[LeetCode 218] Skyline Problem (

A city's skyline is the outer contour of the silhouette formed by all the buildings in that city when viewed from a distance. Now suppose you are given the locations and height of all the buildings as shown on a cityscape photo (Figure A), write a program to output the skyline formed by these buildings collectively (Figure B).

[ Buildings

](https://leetcode.com/static/images/problemset/skyline1.jpg)

Skyline Contour

The geometric information of each building is represented by a triplet of integers [Li, Ri, Hi], where Li and Ri are the x coordinates of the left and right edge of the ith building, respectively, and Hi is its height. It is guaranteed that 0 ≤ Li, Ri ≤ INT_MAX, 0 < Hi ≤ INT_MAX, and Ri - Li > 0. You may assume all buildings are perfect rectangles grounded on an absolutely flat surface at height 0.

For instance, the dimensions of all buildings in Figure A are recorded as: [ [2 9 10], [3 7 15], [5 12 12], [15 20 10], [19 24 8] ].

The output is a list of "key points" (red dots in Figure B) in the format of [ [x1,y1], [x2, y2], [x3, y3], ... ] that uniquely defines a skyline. A key point is the left endpoint of a horizontal line segment. Note that the last key point, where the rightmost building ends, is merely used to mark the termination of the skyline, and always has zero height. Also, the ground in between any two adjacent buildings should be considered part of the skyline contour.
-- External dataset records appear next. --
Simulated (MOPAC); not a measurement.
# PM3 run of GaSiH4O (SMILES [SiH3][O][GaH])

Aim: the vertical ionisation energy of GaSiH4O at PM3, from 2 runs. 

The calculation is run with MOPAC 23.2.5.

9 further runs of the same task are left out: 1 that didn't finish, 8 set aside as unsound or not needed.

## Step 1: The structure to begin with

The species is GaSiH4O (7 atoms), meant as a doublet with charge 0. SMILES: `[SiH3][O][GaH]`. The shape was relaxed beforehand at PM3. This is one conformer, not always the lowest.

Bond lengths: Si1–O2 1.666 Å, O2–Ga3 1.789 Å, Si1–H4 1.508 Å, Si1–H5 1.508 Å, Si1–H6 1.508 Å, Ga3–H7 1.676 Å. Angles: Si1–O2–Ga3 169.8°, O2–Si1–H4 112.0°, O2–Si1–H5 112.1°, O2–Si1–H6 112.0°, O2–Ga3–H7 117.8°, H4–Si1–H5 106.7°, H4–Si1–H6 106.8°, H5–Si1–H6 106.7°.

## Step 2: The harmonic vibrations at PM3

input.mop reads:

For instance, the skyline in Figure B should be represented as:[ [2 10], [3 15], [7 12], [12 0], [15 10], [20 8], [24, 0] ].

Notes:

• The number of buildings in any input list is guaranteed to be in the range [0, 10000].
• The input list is already sorted in ascending order by the left x position Li.
• The output list must be sorted by the x position.
• There must be no consecutive horizontal lines of equal height in the output skyline. For instance, [...[2 3], [4 5], [7 5], [11 5], [12 7]...] is not acceptable; the three lines of height 5 should be merged into one in the final output as such: [...[2 3], [4 5], [12 7], ...]

Solution

1. 如果每个rectangle都去处理就非常难处理，所以需要先预处理，将每个building拆分成左、右两个顶点。区别左右顶点的方法是：左顶点的height设为负， 右顶点height设为正。（左右顶点的处理方式不同）
   例如[ [2 9 10], [3 7 15], [5 12 12] ] ====》拆分成[[2, -10], [9, 10], [3, -15], [7, 15],[5, -12], [12, 12]]
2. 再对拆分后的cornerList按照X坐标排序（升序），如果X坐标相同，则height排升序（因为height小的是会被更高的给覆盖掉）
3. 用一个MaxHeap来维护当前扫描的rectangle的最高高度。如果该点在MaxHeap没有被移除，说明当前建筑还没有结束。
   1）左顶点：遇到就将height加入到MaxHeap
   2）右顶点：找出 MaxHeap 中对应的左顶点的height，移除。说明当前建筑结束。
   3）过程中需记录上prev MaxHeap top element。同时得到当前 MaxHeap top element
   如果 prev Top != current Top，说明
   （1）要么新加入的起点height比以前的更高，那么一定是一个拐点，加入result
   （2）或者，终点移除后，发现有比他矮的建筑，也是拐点，加入result。

class Solution {
    public List<List<Integer>> getSkyline(int[][] buildings) {
        List<List<Integer>> result = new ArrayList<> ();
        if (buildings == null || buildings.length == 0 || buildings[0].length == 0) {
            return result;
        }
        
        
        //1. Split each rectangle into left upper corner and right upper corner
        List<int[]> cornerList = new ArrayList<> ();
        for (int[] building : buildings) {
            cornerList.add (new int[] { building[0], -building[2] });
            cornerList.add (new int[] { building[1], building[2] });
        }
        
        
        //2. Sort cornerList based on x axis
        Collections.sort (cornerList, new Comparator <int[]> () {
            public int compare (int[] list1, int[] list2) {
                if (list1[0] != list2[0]) {
                    return list1[0] - list2[0];
                } else {
                    return list1[1] - list2[1];
                }
            }
        });
        
        PriorityQueue <Integer> heightMaxHeap = new PriorityQueue <> (new Comparator <Integer> () {
            public int compare (Integer i1, Integer i2) {
                return i2 - i1;
            }
        });
        
        int prevHeight = 0;
        heightMaxHeap.offer (0); // add ground horizontal line
        
        //3. scan corner list and get the result
        for (int[] corner : cornerList) {
            // left corner: push height into maxHeap, right Corner, remove the height (current building completes)
            if (corner[1] < 0) {
                heightMaxHeap.offer (-corner[1]);
            } else {
                heightMaxHeap.remove (corner[1]);
            }
            
            int currentMaxHeight = heightMaxHeap.peek ();
            if (currentMaxHeight != prevHeight) {
                prevHeight = currentMaxHeight;
                // List<Integer> temp = new ArrayList<> ();
                // temp.add (corner[0]);
                // temp.add (currentMaxHeight);
                result.add (Arrays.asList (corner[0], currentMaxHeight));
            }
            
        }
        
        return result;
    }
}